We acknowledge that we gather at Santa Rosa Junior College on the territorial traditional land of the Pomo People in Santa Rosa and the Coast Miwok People in Petaluma, past and present, and honor with gratitude the land itself and the people who have stewarded it throughout the generations. This land acknowledgement calls us to commit to continuing to learn how to be better stewards of the land we inhabit. 
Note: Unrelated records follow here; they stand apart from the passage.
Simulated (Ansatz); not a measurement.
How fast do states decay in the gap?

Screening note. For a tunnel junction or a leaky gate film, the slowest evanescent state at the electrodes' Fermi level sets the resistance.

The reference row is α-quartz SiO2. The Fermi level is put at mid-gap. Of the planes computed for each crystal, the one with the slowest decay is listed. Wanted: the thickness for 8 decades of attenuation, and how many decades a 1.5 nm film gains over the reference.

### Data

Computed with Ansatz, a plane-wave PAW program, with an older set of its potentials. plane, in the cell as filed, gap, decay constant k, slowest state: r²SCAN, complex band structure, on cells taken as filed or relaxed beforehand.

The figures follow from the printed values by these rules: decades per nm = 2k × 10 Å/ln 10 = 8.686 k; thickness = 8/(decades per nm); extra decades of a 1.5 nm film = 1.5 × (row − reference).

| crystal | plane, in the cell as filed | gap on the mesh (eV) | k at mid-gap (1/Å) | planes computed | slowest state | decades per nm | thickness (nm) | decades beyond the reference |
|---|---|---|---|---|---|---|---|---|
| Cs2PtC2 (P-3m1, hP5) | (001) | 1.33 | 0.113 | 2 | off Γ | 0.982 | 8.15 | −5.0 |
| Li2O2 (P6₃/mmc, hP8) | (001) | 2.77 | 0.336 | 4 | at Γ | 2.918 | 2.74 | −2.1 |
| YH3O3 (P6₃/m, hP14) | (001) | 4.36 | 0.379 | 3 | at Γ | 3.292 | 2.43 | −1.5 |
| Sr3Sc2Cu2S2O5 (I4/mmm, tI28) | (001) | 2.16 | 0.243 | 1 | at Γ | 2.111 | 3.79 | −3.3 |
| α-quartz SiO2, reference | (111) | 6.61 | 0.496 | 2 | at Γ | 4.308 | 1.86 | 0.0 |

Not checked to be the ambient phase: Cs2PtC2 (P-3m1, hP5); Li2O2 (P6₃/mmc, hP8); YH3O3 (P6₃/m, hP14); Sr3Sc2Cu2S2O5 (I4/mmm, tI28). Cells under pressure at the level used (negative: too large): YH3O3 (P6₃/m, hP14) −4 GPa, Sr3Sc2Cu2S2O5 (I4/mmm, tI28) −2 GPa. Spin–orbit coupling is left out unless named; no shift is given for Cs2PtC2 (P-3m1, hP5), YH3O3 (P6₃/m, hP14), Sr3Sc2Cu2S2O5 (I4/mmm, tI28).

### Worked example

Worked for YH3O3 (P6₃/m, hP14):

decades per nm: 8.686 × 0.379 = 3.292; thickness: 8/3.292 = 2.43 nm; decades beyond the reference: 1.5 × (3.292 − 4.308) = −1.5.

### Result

We recognize that every member of the Santa Rosa Junior College community has benefitted, and continues to benefit, from the use and occupation of this land since the institution’s founding in 1919. Consistent with our values of community and diversity, we have a responsibility to acknowledge and make visible the colleges’ relationship to Native peoples. By offering this Land Acknowledgement, we affirm Indigenous sovereignty and will work to hold Santa Rosa Junior College more accountable to the needs of American Indian and Indigenous peoples.


As a step toward honoring the truth and achieving healing and reconciliation, Santa Rosa Junior College commits to open all public events and gatherings with a statement acknowledging the traditional Pomo and Coast Miwok lands on which we stand. It further commits to support faculty in exercising the option to incorporate a statement into instructional syllabi. Such statements become truly meaningful when coupled with authentic relationships and sustained commitment. We therefore commit to move beyond words into programs and actions that fully embody a commitment to Indigenous rights and cultural equity.


Brenda Flyswithhawks, Tsalági Eastern Cherokee, Psychology, Behavioral Sciences
Gary Sheard Vargas, Kashia Pomo, SRJC Student
Josephine McKay, Dry Creek Pomo and Sierra Miwok, Psychology, Behavioral Sciences 
AC Panella, Indigenous Ally, Communication Studies, Petaluma 
Sandy Sigala, Hopland Band of Pomo Indians, Student Life Equity & Engagement
Malesse Warner, Mescalero Apache/Cherokee, Director, Early Childhood Education
Rose Hammock, Pomo, Wailacki, and Maidu, SRJC Student 


A land acknowledgement is a “formal statement that recognizes and respects Indigenous Peoples as traditional stewards of this land and the enduring relationship that exists between Indigenous Peoples and their traditional territories,” according to the American College Personnel Association.

To recognize the land is an expression of gratitude and appreciation to those whose territory we reside on, and a way of honoring the Indigenous people who have been living and working on the land from time immemorial. It is important to understand the long-standing history that has brought us to reside on this land, and to seek to understand our place within that history. 

Land acknowledgements do not exist in a past tense, or historical context: colonialism is a current ongoing process, and we need to build our mindfulness of our present participation. Acknowledging the land is Indigenous practice and protocol. 



  • Offer recognition and respect.
  • Counter the “doctrine of discovery” with the true story of the people who were already here.
  • Create a broader public awareness of the history that has led to this moment.
  • Begin to repair relationships with Native communities and with the land.
  • Support larger truth-telling and reconciliation efforts.
  • Remind people that colonization is an ongoing process, with Native lands still occupied due to deceptive and broken treaties.
  • Take a cue from Indigenous protocol, opening up space with reverence and respect.
  • Inspire ongoing action and relationship.


To acknowledge the traditional territory is to recognize its longer history, reaching beyond colonization and the establishment of European colonies, as well as its significance for the Indigenous peoples who lived and continue to live upon this territory, and whose practices and spiritualities were tied to the land and continue to develop in relationship to the land and its other inhabitants today. 

Acknowledgment by itself is a small gesture. It becomes meaningful when coupled with authentic relationships and informed action. However, this beginning can be an opening to greater public consciousness of Native sovereignty and cultural rights, a step toward equitable relationship and reconciliation.

Acknowledgment is a simple, powerful way of showing respect and a step toward correcting the stories and practices that erase Indigenous people’s history and culture and toward inviting and honoring the truth.

Yah.wii' Wado ᏩᏙ (Thank you) 

This statement was developed in partnership with local Indigenous peoples and is a living document.